Geothermal can’t wait a decade every time it wants to dig a hole. We need to let it run.
Geothermal’s True Renaissance: Flexible EGS, Closed Loop Systems vs Baseload
So far, we've explored the technological breakthroughs that position geothermal as a prime candidate for achieving true energy abundance. We've also examined the crucial policy and regulatory shifts required for geothermal to compete effectively with lower-cost renewables like solar and wind. But perhaps the most significant inflection point still lies ahead: the inevitable evolution of the U.S. energy mix and the rapidly changing dynamics of the electric grid. The result? Geothermal could soon go from overlooked to unstoppable, ushering in a true geothermal renaissance!

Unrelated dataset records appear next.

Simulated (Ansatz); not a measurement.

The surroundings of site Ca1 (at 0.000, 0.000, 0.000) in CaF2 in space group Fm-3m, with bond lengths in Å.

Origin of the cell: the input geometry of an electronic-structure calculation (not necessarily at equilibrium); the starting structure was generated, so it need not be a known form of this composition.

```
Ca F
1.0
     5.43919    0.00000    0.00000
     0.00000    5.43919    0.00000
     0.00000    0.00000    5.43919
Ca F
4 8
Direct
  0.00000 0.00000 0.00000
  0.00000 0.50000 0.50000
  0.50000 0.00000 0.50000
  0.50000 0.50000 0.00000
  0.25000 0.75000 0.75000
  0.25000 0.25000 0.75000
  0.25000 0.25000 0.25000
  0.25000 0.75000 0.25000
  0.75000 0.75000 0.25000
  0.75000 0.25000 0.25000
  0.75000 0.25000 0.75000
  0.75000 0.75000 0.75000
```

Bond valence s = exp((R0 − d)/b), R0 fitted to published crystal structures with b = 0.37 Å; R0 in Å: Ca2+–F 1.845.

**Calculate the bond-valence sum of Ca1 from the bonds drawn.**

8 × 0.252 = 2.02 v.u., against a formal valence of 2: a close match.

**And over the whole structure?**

In our previous post on energy learning curves, we discussed how the marginal cost of electricity generation is expected to trend toward zero by 2030 due to the rapid expansion of renewable energy. As a result, utilities are increasingly adopting renewables, as it is in their best financial interest to purchase the cheapest electricity available.
States like California and Texas have already accelerated their renewable energy adoption, leading to dangerously low net load levels on the grid. The duck curve best illustrates this phenomenon, which shows the impact of midday energy oversupply. At peak solar generation, utilities are sometimes forced to pay other grid operators to absorb the excess electricity. Meanwhile, as the sun sets, energy ramp rates become even steeper, making grid management increasingly challenging as renewables scale.
Two types of power generation can help manage increasing grid variability: baseload and firm (dispatchable) power. Baseload power, like nuclear energy, runs continuously to meet the minimum energy demand on the grid. Firm power, like natural gas plants, can be dispatched on demand, providing flexibility without needing to operate 24/7 like baseload power.
Geothermal energy is uniquely positioned to capitalize on the growing instability of the grid and the shortcomings of U.S. energy infrastructure. Achieving firm, dispatchable power is geothermal’s holy grail. Geothermal is one of the only energy sources in the world that can economically operate both as a baseload and a firm energy source. Nuclear energy isn’t cost-effective for dispatchable power, while hydropower, though dispatchable, is geographically constrained.
Hawaii’s Puna Geothermal Venture is currently the only commercial facility that has successfully demonstrated flexible geothermal operations, adjusting its output between 38 MW and 22 MW. However, startups like Fervo Energy and Eavor are also making strides in this space.
Fervo Energy successfully demonstrated its FervoFlex trial at the end of 2023, showcasing geothermal’s potential for flexible power generation. Eavor, meanwhile, is developing a closed-loop geothermal system called Eavor-Lite. This system circulates convection fluids in a sealed loop: cold fluids are injected, heated by conduction from hot rock formations, and returned to the surface to generate electricity. Unlike traditional geothermal, closed-loop systems don’t rely on permeability or a reservoir—only a sufficiently high underground temperature. However, this approach has a fundamental limitation: conduction-based heat transfer is constrained by the laws of physics, capping how much thermal energy the system can extract.